Chapters in the History of the Book–Book Curses.

Detail from the Lindisfarne Gospels

Detail from the Lindisfarne Gospels

This book belongs to none but me
For there’s my name inside to see.
To steal this book, if you should try,
It’s by the throat that you will hang high.
And ravens then will gather ‘bout
To find your eyes and pull them out.
And when you’re screaming “oh, oh, oh!”
Remember, you deserved this woe.
–Anonymous German scribe.

Before printing was invented, every clay tablet, scroll or book (manuscript) had to be written or copied out by hand. In order to protect such valuable and laboriously created materials, scribes would often include a few lines intended to prevent theft or damage, or even to curse those who might alter the text. These book curses often invoked the wrath of the gods, included inventive punishments or, by the Medieval period, excommunication or even anathema to discourage any would-be thief.

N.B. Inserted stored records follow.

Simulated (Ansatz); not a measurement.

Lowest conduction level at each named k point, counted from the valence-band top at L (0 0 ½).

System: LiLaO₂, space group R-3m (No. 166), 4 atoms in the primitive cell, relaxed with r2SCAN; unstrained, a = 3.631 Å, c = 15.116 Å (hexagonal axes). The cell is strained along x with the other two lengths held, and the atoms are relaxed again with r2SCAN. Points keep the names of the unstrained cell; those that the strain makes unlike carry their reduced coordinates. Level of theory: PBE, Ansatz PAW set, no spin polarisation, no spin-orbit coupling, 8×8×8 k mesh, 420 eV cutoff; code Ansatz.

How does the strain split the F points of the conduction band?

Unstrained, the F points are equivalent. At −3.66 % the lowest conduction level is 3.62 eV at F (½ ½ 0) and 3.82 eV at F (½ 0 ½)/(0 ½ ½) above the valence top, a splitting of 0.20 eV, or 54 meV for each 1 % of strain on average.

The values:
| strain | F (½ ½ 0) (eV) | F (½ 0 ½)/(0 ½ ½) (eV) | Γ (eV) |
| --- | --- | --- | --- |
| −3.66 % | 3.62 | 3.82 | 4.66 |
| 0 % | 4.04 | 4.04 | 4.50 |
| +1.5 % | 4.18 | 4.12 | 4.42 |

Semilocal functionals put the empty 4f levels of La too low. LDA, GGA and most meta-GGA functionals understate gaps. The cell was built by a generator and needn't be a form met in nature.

The oldest known book curse comes down to us from the ancient Assyrians:

The palace of Ashur-bani-pal, king of hosts, king of Assyria, who putteth his trust in the gods Asher and Belit…I have transcribed upon tablets the noble products of the work of the scribe which none of the kings who had gone before me had learned, together with the wisdom of Nabu insofar as it existeth [in writing]. I have arranged them in classes, I have revised them and I have placed them in my palace, that even I, the ruler who knoweth the light of Ashur, the king of the gods, may read them.  Whosoever shall carry off this tablet, or shall inscribe his name on it, side by side with mine own, may Ashur and Belit overthrow him in wrath and anger, and may they destroy his name and posterity in the land.

More Medieval examples:
Book of [the Abbey of] Saints Mary and Nicholas of Arnstein: If anyone take away this book, let him die the death; let him be fried in a pan; let the falling sickness and fever seize him; let him be broken on the wheel, and hanged. Amen.
From: British Museum, Ms. Harley 2798, folio 235 verso.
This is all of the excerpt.